Substituting (14) in (13), the expected number of failed machines is represented as follows:
The expected number of failed machines at step t can be extracted using the following Algorithm 1:
Algorithm 1 Finding the optimal number of failed machines at step t. |
Input: , , and .
|
Output: The optimal number of that dedicated to replace failed CRs. - 1:
Arbitrarily initialize; - 2:
if CR-Failure() - 3:
{ - 4:
while - 5:
{ - 6:
- 7:
- 8:
} - 9:
return ; - 10:
} - 11:
End
|
Given a good initial approximation, the time complexity of Newton’s method to compute a root of a function with -digit precision is O((log )F()) where F() is the cost of calculating with -digit precision.

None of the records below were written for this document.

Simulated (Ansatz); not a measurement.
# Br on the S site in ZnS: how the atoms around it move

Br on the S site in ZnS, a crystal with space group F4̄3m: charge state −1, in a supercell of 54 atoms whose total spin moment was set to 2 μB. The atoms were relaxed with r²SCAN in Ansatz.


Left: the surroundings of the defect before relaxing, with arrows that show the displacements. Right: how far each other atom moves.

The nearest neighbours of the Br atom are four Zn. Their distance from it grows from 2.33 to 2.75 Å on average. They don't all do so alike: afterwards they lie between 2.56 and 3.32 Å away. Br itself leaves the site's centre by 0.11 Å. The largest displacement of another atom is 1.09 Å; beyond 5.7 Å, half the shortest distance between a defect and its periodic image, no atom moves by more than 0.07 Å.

Definition 2. Any request from any client is accepted if the number of free CRs is sufficient to serve the request and the CP is capable of meeting the QoS requirments for the request.
5. Results, Analysis, and Discussion
In this section, we evaluate our proposed security scheme (FS) against an intolerance scheme (IS) in which a failed task is re-added to the waiting queue. Profit and end-to-end delay are the performance metrics used in the comparison. To gauge our scheme’s efficacy, we looked at how well it improves a CP’s profits while cutting down on client request waiting times. An adequate number of replicates were performed, and the results were averaged to ensure a 95% level of confidence and relative errors of less than 5%. We looked at how the proposed scheme (FS) performs using a variety of settings for the parameters. We examined the performance under different parameter settings.
Table 1 shows the parameters used to evaluate the proposed scheme.
Although some CRs may have failed, our scheme will continue to process requests from clients. Customers who are unhappy with their service because of machine failure are more likely to consider switching to a different CP, thereby reducing the profits of the CP.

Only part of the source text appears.